Despite Roadblocks, Residents In Iran's Zahedan Again Hold Anti-Government Protests


Anti-government protesters took to the streets after Friday Prayers in the southeastern Iranian city of Zahedan, despite attempts by security forces to ward off demonstrations by choking off the main roads leading through the city.

Molavi Abdulmajid, an adviser to Molavi Abdolhamid, a spiritual leader for Iran’s Sunni Muslim population, said in an interview with RFERL’s Radio Farda that military forces had set up checkpoints in the city on January 20 in “an attempt to create terror in the city after the appointment of the new commander of the country's police force.”

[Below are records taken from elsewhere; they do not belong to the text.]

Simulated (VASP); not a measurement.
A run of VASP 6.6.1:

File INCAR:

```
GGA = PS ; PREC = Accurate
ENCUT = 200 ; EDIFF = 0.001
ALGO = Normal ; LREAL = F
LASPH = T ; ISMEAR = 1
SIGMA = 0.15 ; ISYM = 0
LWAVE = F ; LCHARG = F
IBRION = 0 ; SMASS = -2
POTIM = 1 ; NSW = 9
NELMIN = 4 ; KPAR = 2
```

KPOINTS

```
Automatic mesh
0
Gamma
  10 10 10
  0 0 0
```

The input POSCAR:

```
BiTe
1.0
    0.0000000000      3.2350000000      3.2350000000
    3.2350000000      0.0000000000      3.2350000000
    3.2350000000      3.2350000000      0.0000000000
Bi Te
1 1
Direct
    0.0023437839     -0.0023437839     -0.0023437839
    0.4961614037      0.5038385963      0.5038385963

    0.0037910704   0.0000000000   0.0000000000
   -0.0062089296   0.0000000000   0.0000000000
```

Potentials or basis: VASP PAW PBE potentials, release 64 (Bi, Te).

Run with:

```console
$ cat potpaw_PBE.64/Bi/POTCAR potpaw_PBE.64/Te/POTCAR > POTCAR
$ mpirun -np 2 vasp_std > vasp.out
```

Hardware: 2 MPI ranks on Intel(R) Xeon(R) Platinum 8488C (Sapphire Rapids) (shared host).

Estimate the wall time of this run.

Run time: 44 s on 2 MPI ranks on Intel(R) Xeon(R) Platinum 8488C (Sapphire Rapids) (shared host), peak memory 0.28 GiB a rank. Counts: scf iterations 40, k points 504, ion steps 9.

Abdulmajid said the Islamic republic wants them to stop the demonstrations, which were sparked by the death of a young woman in September while in police custody in Tehran and exacerbated by a brutal crackdown, known as Bloody Friday, in Zahedan.

"Until the issue of Bloody Friday and the people of Zahedan who were killed and injured is resolved, this situation will continue," Abdulmajid added.

During the Bloody Friday massacre in Zahedan on September 30, almost 100 people were killed and hundreds injured by security forces during unrest triggered by the death of 22-year-old Mahsa Amini and the alleged rape of a 15-year-old girl by a local police commander.

Meanwhile, Abdolhamid once again criticized government officials and the security situation in Sistan-Baluchistan Province in his sermon on January 20, saying in a thinly veiled reference to 83-year-old Supreme Leader Ayatollah Ali Khamenei that "80-year-olds and 90-year-olds should not make decisions for today's youth."

Abdolhamid is the director of the main Sunni seminary in Iran and has been under pressure for his comments against the Islamic republic.

Videos published on social media after prayers on January 20 showed fresh demonstrations in Zahedan with people chanting anti-government slogans.


Anger over Amini's death on September 16 has prompted thousands of Iranians to take to the streets nationwide to demand more freedoms and women's rights. The widespread unrest represents the biggest threat to the Islamic government since the 1979 revolution.

The activist HRANA news agency said that, as of January 15, at least 522 people had been killed during the unrest, including 70 minors, as security forces try to stifle widespread dissent.

Sunni Muslims make up the majority of the population in Sistan-Baluchistan Province in southeastern Iran where Abdolhamid is based but make up only about 10 percent of the population in Shi'a-dominated Iran overall.